July 31, 2010
This is an interesting podcast about how data mining pushes marketing to a new level from marketplace (american public media). It is only 5 min long, starting at 09:49 until 14:26 as there are other topics discussed in the radio show. If you do not want to listen to the whole show just click on the timebar to move around.
The podcast starts like this:
Kai Ryssdal: Almost everything you do, short of taking a long, lonely walk in the woods or something, leaves little bits of electronic data behind. Every time you search the Internet, you punch something into your mobile phone or you write on someone’s Facebook wall, there’s a giant industry right behind you sucking up all that data and using it to figure out how to sell you something. Toothpaste to life insurance. The data mining business, as it’s known, is growing 10 percent a year, and as you might have guessed, the amount of data we produce is booming.
July 24, 2010
When I first stumbled over Kaggle I thought it was just a page offering a data analysis competition. But I was wrong, it is a page which offers a platform for data-related competitions. Companies, researchers, government and others can open their research request to any analysts worldwide seeking the best solution possible. This approach is much more likely to yield an innovative solution to problems that seem impossible to solve as a single company or organization barely has the perfect team or technique to solve any given obstacle. Publishing a data analysis assignment via such a platform not only improves the chances of generating the most suitable results but also offers academical researchers the option to interact with the business world. They can test and improve their new methods applying them on industrial challenges.

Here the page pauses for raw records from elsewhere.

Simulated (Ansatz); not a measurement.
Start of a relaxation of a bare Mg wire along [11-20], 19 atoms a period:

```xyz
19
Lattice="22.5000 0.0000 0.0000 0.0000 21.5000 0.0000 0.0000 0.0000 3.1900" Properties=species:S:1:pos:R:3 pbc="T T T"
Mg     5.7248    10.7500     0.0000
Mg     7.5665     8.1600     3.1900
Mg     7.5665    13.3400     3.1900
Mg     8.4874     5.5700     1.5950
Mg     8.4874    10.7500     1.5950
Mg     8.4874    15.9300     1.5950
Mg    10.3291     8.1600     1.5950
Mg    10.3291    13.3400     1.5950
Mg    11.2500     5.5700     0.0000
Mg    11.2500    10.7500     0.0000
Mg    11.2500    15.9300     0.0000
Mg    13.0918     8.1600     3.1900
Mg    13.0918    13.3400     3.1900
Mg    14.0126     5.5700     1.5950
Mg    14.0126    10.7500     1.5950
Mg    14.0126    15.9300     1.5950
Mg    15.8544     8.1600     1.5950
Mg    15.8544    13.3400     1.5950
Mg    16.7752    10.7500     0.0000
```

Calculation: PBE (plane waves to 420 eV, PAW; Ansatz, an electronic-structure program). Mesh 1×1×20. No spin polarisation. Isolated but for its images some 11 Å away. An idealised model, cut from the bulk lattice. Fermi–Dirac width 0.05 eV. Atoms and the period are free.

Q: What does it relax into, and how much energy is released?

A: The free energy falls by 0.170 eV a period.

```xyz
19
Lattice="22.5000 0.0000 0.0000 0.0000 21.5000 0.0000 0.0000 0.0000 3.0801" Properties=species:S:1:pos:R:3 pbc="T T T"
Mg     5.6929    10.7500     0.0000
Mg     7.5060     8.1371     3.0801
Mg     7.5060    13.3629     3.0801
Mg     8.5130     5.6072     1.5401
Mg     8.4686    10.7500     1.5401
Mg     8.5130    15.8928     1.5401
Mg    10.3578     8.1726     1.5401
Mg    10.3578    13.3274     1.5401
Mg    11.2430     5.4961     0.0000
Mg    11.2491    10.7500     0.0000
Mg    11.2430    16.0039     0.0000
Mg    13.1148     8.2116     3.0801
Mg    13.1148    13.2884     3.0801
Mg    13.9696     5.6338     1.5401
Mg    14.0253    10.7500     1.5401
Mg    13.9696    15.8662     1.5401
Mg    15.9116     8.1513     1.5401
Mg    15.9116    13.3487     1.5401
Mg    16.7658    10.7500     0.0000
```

Of course the idea of putting up a competion for business related topics by companies is not new. For example, in 2006 Netflix, a DVD rental provider, offered $1m to the analyst who could improve their recommendations algorithm by 10%. $1m dollars seems like a huge prize but according to Netflix CEO Reed Hastings, an improvement of 10 per cent was worth “well in excess of $1m”.
Something that really amazed me is that hosting a contest on Kaggle is for free! They take care about all the competitions privacy, provide the infrastructure and it is quite easy to set up a contest.
Here the three steps to host a competion on Kaggle:
STEP 1: The competition host posts contest details
The competition host frames the contest and uploads relevant data. Framing the contest involves setting a deadline, outlining the competition’s objectives, describing any data, providing submission instructions and the criteria by which the winner will be selected. Visit Post a Contest to step through the process.
STEP 2: Competitors upload their predictions
Competitors upload their submissions. For predicting-the-past competitions, submissions are evaluated on-the-fly (against a solution file uploaded during STEP 1). For predicting-the-future competitions, submissions are evaluated once the relevant event has taken place (but the competition host can make use of the forecasts in the meantime).
STEP 3: Predictions are evaluated based on their accuracy
Once the deadline passes, the winners are selected. In some competitions, the prize may not be awarded until a satisfactory explanation is received.
I love the idea!
Here is a great interview with the CEO of Kaggle.
What about you?
Would you enter a competion on Kaggle?
July 7, 2010
How do you decide which statistical software to use? Sure you think about which one you handle best or which is most suitable for the analysis aim. But it can also be helpful to consider the size of the software’s market share and whether it is growing or shrinking. It is important to check whether your software skills are still up to date or to make a strategic decision about what package should be adopted when starting to build a new system. Ranking though is not an easy task, Robert A. Muenchen presents various ways of measuring the popularity or market share of BMDP, JMP, Minitab, R, R-PLUS, Revolution R, S-PLUS, SAS, SPSS, Stata, Statistica, and Systat. He researches different indicators such as internet discussion, internet search, surveys of use, impact on scholarly activity, growth in capability and job market.
The open source tools grow in popularity, especially R challenges commercial packages. Although SAS and SPSS are prevalent in the business community and STATA is the first choice in educational area. Overall each software is the most widely used in one market or another.